The Corporal Punishment of Minors in Lima (Peru), 1821–c. 1900

Sunday, January 5, 2014: 11:20 AM
Columbia Hall 9 (Washington Hilton)
G. Antonio Espinoza, Virginia Commonwealth University
The goal of this paper is to analyze elite ideas, official regulations, and actual uses of corporal punishment against minors in Lima during the post-independence period. Governmental efforts to regulate corporal punishment had limited effects due to the inability of the state to enforce its own laws, as well as the contradiction between enlightened and liberal ideals and the realities of a stratified society. Within a society where corporal punishment was common, contemporaries distinguished between various types. Since the colonial period enlightened intellectuals and politicians criticized whipping because they considered it degrading to free, rational men. In the early years after independence, political authorities forbade flogging but authorized its use to punish slaves and sailors. Despite the official prohibition, teachers kept on using the whip because it was a prompt, exemplary form of punishment that some parents approved.

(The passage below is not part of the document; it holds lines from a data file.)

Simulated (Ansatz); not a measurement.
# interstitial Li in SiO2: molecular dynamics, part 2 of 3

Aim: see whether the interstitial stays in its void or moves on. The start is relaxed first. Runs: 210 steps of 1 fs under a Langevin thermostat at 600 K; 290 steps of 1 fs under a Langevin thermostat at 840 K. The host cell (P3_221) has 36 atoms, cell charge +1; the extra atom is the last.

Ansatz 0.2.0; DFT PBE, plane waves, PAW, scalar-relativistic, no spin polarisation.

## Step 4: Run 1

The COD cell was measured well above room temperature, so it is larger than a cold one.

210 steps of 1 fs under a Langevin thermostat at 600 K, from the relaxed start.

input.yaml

Since the late 1840s the use of corporal punishments in Lima, especially the lash, became a controversial subject Incidents related to whipping were not only about law-abidance or children’s feelings. Honor, authority, and effective school discipline were also at stake. As private and public involvement in education intensified, teachers were under greater scrutiny.  Parents became more sensitive about the schooling process. They wanted to protect their parental authority, their rights as fee-paying clients, and their child’s dignity and – by extension – their family’s reputation. It is possible that the abolition of slavery in 1854, which also meant the end of whipping as an acceptable punishment for slaves, had some effect over the public perception of this practice. Even after the passing of new regulations in the second half of the nineteenth century, the sanctions on teachers who flogged their students were inconsistent. The status of the accuser and the past performance of the accused teacher were both influential in the outcome.